One, a high-pressure motor rated with a 12,000lb (5.4t) capacity, is designed for lifting utility loads. The other, operating at a much lower 350lb (160kg) capacity is for man-lifting.
The dual-mode concept is aimed primarily at onshore oil drilling rigs, where space is at a premium.
‘There is often a need on such rigs to lift a man to, say, the top of the derrick to perform, inspections, maintenance or repairs” says Jennifer Eckert, global product manager for Ingersoll Rand’s Material Handling Business. It is inadvisable to use the rig’s normal utility winch for this. “Such winches have capacities of around 5t; if the operative being lifted should, say, catch his foot while the winch is still pulling him upwards, serious injury could result.”
It was just such a fatality, on an offshore rig in the year 2000, which set Ingersoll Rand on the road to devising a safer solution—a winch designed specifically for carrying people. Their first dedicated man-lifting winch was launched the following year. With capacities of around 350lb—of the same order as the weight of a man—these can lift with ease but will not cause serious injury in the event of any entanglement.
“Offshore rigs now use dedicated man-lifting winches as standard,” says Eckert. Onshore rigs, however, do not. They are much smaller, because they do not have to function as life-support systems for the workers and the work being carried out on them, and also because they have to be disassembled onto semi-trailers and moved to new locations after fairly short times. Space on such rigs is therefore much more restricted, and having two winches in place of one has not caught on as a concept.
“Nor are there onshore equivalents to the international maritime safety regulations that apply to offshore rigs to enforce their use,” says Eckert. Sales of dedicated man-lifting winchesfor land-based rigs have not taken off.
Yet in March 2016 there were 520 land rigs operating in North America. In March 2017 there were 994. Today there are 1,156. And most of them would appear to be using heavy-duty winches for man-lifting.
Hence the thinking behind Ingersoll Rand’s new offering. A single product, it takes up the space of only one winch yet safely accomplishes the two different functions of lifting heavy equipment and lifting people.

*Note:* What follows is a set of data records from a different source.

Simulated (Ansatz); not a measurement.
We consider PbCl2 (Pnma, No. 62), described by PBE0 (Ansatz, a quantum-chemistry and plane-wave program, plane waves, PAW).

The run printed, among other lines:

Built around a single rope-winding drum, it is based on the Ingersoll Rand ‘Hydraulic Force’ series of winches, which are designed specifically for land rigs. Instead of one hydraulic motor, however, it has two. The utility motoris mounted on the left-hand end of the drum; the man-lifting motor is on the right-hand end.
A specially-designed—and lockable—mode selector switch shifts between them. Separate levers—again, one at each end of the drum—control each motor, so the operator can be certain which mode he is in.
An additional safety—introduced at the suggestion of customers seeing the prototype—is that the cover to the mode selector can be locked. A protocol in which the key to it is carried by the man being lifted giving him confidence that even an operator unknown to him cannot switch to the wrong mode.
A relief valve on the man rider motor is tested and set at the factory, preventing the winch from lifting a load that exceeds 125% of the rated capacity of the man rider mode. In case of an emergency a two-way valve with a lever enables a quick shutdown of the system. In addition, if the rig were to lose power, the winch can be connected to an auxiliary hydraulic system to support the safe lowering of the worker or load on the end of the wire. And multi-static disk brakes on each motor combined with counterbalance valves provide redundant braking systems in each operating mode.
The aim is to provide onshore rig operators with the option of enhancing safety while purchasing and maintaining one winch instead of two. “This is the most innovative winch design on the market,” says Eckert. “The underpinning technology solves our customer’s fundamental safety, space and productivity problems that come with operating and maintaining two different winch products. With Ingersoll Rand’s dual-purpose winch, one motor lifts heavy equipment and the other lifts personnel. We’ve removed the hassle.”